Just made a drug deal by throwing my money to my dealers window and receiving weed the same way. We are the definition of typical lazy stoners.
oh, it's pms. I almost cried yesterday bc my roommates didn't seem perky enough when I got home.
He won't stop licking me..... im choosing your date next time.
I offered to buy ihop waffles for all the homeless people outside the metro. It was time to go to bed.
I hear youre working today. To keep you entertained, ive compiled a list of condiments that my dick has NOT been slathered in since last Friday: Relish, and raspberry jam. That's right.
he said verbatim, he wants to "bang you hard".
I thought you were single?
I am. But thats cuz no one wants to marry shame and regret doused in tequila. But thanks for reminding me ya dick.
I think a van full of parolees just blew me kisses. Thoughts?
So I went to daintily fall onto my bed like I was in a hotel commercial and I completely missed my matress and landed on my floor. Just thought u should know.
It was like a square peg in a round hole... I've never seen one shaped like a stick of butter...
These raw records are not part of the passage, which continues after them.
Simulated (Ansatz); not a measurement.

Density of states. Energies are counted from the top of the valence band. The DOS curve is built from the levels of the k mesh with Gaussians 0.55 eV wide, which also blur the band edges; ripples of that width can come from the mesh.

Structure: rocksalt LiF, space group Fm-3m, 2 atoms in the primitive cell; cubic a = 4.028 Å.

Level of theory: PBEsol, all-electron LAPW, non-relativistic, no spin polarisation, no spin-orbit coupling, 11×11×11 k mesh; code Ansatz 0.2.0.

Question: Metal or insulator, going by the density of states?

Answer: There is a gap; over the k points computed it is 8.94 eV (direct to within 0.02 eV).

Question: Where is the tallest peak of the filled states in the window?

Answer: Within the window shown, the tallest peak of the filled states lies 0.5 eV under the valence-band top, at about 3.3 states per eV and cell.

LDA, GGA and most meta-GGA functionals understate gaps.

I feel like I put a fire out with my hand but idk if that was a dream or not
No? The only contact I've had with him for months was when I drunk texted him from Costa Rica to say that all jazz sounds the same
Is it acceptable to pay for WiFi on flights solely for the purpose of getting on Tinder to find a sugar daddy on the plane that doesn’t mind upgrading me to first class?
Do it. You’re flying for two weddings. You’re gonna need that first class.
That butt dial turned into a booty call.
My last Google search was 'can an impotent man have sex'. I don't even want to know what I did with that guy.